Saturday, March 28, 2009

Tea Party, Anyone?

I have tried to stay away from politics and other distressing news, but a friend forwarded this article that deserves sharing. It's irreverent, long, full of expletives and arcane economic jargon, probably biased, and I don't care. It sums up my collective disgust with the idiots we elected in Washington and the idiots who are managing our money and being blessed for their incompetence with our tax dollars. So here you go, if you have the stomach for it:

http://www.rollingstone.com/politics/story/26793903/the_big_takeover/print

I also liked Jim Jubak's column this week, entitled It wasn't a bailout, it was a heist; and it's still going on.

And I hear rumblings, even here in the hinterlands. People are PO'd, organizing "Tea Parties" across the country. Even in Tennessee, where we generally just mind our own business, and let the madness play out on the two coasts without getting too worked up about it, seven rallies are planned for April 15 across the state. If you happen to have your pitchfork handy and want to become part of the rabble at the gates, check it out at:

http://www.officialtaxdayteaparty.com/index.html

When I was in college, we were sure the "Revolution" was just around the corner. Of course, the revolution was perceived as being some version of socialism/communism, where we would all come to our collective senses and just get along. We were actually taught by our professors that Marx was right, that the workers of the world would unite, and that "from each according to his abilities, to each according to his needs," was a good way to run the world. I started to get a clue when I quit school after my junior year, and went into factory work to organize my fellow proletariat. That's when I discovered that most of my colleagues were interested in some form of the America Dream, not the Brave New World of Collectivism. They wanted to get ahead, make something of their lives, and garner the blessings of capitalism in the form of a better life for their kids.

I went back to college the next year, somewhat chastened in my zeal for socialist utopia.

My final epiphany was when I became an elected official on the local school board in my forties. That's when I discovered the sheer insanity of bureaucratic institutions, the venality and self-interest of my fellow board members, and the hypocrisy of "progressive" intentions as applied to practical, real-life applications, affecting real people (children and parents, trapped in a government-run coercive monopoly) in a supremely negative way. Add to that a collective cover-your-ass mentality that actively discouraged objective evaluation of the consequences of any action or program, and my transition to anarchist was complete. Okay, maybe Libertarian. On a good day.

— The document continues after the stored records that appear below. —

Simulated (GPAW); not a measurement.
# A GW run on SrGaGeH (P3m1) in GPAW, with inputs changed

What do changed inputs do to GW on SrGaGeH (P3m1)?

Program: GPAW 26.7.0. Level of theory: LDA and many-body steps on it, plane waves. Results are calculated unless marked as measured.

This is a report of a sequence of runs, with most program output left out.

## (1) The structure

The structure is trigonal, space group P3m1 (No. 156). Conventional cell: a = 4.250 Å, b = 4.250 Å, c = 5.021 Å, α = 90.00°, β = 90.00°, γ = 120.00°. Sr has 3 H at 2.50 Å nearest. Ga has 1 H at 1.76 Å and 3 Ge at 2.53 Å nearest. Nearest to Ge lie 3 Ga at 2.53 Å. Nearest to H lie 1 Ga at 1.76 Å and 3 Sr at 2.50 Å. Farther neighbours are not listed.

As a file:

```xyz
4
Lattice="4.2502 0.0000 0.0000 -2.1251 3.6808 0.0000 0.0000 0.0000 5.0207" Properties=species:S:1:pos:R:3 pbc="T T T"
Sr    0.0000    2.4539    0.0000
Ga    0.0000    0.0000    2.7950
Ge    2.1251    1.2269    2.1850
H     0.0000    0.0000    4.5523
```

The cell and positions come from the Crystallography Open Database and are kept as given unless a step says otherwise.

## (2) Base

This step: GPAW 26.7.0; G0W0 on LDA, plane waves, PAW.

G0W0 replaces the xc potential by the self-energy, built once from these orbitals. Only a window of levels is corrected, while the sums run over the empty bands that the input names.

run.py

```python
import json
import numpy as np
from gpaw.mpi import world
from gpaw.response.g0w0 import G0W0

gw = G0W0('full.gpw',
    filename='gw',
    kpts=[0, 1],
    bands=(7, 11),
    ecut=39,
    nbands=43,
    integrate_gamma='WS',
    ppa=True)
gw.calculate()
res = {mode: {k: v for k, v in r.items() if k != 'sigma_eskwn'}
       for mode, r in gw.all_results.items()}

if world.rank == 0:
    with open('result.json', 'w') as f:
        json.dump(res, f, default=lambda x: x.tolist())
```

Since the current political and economic hierarchy seems determined to destroy what is left of liberty and initiative in this country, I find it ironic that I may yet see the "Revolution" in the form of taxpayer revolt against failed socialistic models.

Bring it on.

1 comment:

Unknown said...

You will be pleased, perhaps, to know that I have succeeded in getting the day off work to attend the protest in Seattle. I am more pleased with the fact that my coworkers all but INSISTED I go, and felt sad that they couldn't, because over the course of the last year I have converted them all to Libertarianism. Huzzah!